Image credit to Amanda Wray.
There is a new website dedicated to presenting the case for basic income. It features useful information and resources directed to decision makers, journalists, academics, politicians and, more generally, anyone interested in society and how basic income may become an integral part of a new way of organizing people.
In this website, one can find a way to conceive basic income as a permanent deficit economy, an idea brought forward by Geoff Crocker, an economist and philosopher from the UK, a set of arguments to justify it, and a list of answers to common objections to the [basic income] concept. It also presents reviews of recent books on basic income, from Phillipe van Parijs, Malcolm Torry, Anne Miller and Guy Standing, among others, and several research articles by Geoff Crocker.
More information at:
André Coelho, “VIDEO: The economics of basic income (by Geoff Crocker)”, Basic Income News, April 26th 2018
My basic complaints with basic income:
1. Creation of an idle class.
2. Being taxed for being a productive high earner.

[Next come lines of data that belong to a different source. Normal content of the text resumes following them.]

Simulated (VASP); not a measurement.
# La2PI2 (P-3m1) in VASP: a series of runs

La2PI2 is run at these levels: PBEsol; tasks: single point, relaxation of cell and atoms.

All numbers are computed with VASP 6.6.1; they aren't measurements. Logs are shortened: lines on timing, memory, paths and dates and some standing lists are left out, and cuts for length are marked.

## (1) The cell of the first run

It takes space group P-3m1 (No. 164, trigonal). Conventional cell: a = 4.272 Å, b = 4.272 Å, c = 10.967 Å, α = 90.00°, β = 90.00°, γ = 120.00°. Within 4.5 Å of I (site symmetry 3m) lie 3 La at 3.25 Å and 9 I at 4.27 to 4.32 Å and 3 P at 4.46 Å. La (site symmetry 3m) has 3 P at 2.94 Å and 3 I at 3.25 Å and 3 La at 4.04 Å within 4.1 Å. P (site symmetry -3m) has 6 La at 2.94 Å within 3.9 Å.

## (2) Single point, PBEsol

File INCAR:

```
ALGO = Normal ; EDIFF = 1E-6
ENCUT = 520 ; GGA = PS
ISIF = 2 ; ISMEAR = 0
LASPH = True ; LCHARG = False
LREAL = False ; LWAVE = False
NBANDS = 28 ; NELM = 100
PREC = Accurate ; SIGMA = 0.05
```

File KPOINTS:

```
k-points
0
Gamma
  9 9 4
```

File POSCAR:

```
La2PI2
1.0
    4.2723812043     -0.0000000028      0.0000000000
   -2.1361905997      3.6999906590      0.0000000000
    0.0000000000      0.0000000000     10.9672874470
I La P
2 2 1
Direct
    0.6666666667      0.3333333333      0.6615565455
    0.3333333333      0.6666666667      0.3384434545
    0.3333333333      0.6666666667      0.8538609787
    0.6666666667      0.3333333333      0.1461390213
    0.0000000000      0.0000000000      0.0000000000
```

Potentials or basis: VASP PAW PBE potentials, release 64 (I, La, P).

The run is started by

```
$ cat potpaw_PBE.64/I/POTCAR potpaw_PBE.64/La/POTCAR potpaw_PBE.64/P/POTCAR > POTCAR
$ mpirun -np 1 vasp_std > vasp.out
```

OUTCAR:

3. An incentive to have children to gain additional income.
4. Not a replacement for welfare,
5. As a replacement for welfare, there is a real danger of cash being used for bad behavior (cigarettes, drugs, alcohol, etc,) rather than food, shelter, clothing, insurance premiums, etc..
6. Inevitable “government management.”
7. Create the UBI voter.
My basic support for:
1. No welfare bureaucracy.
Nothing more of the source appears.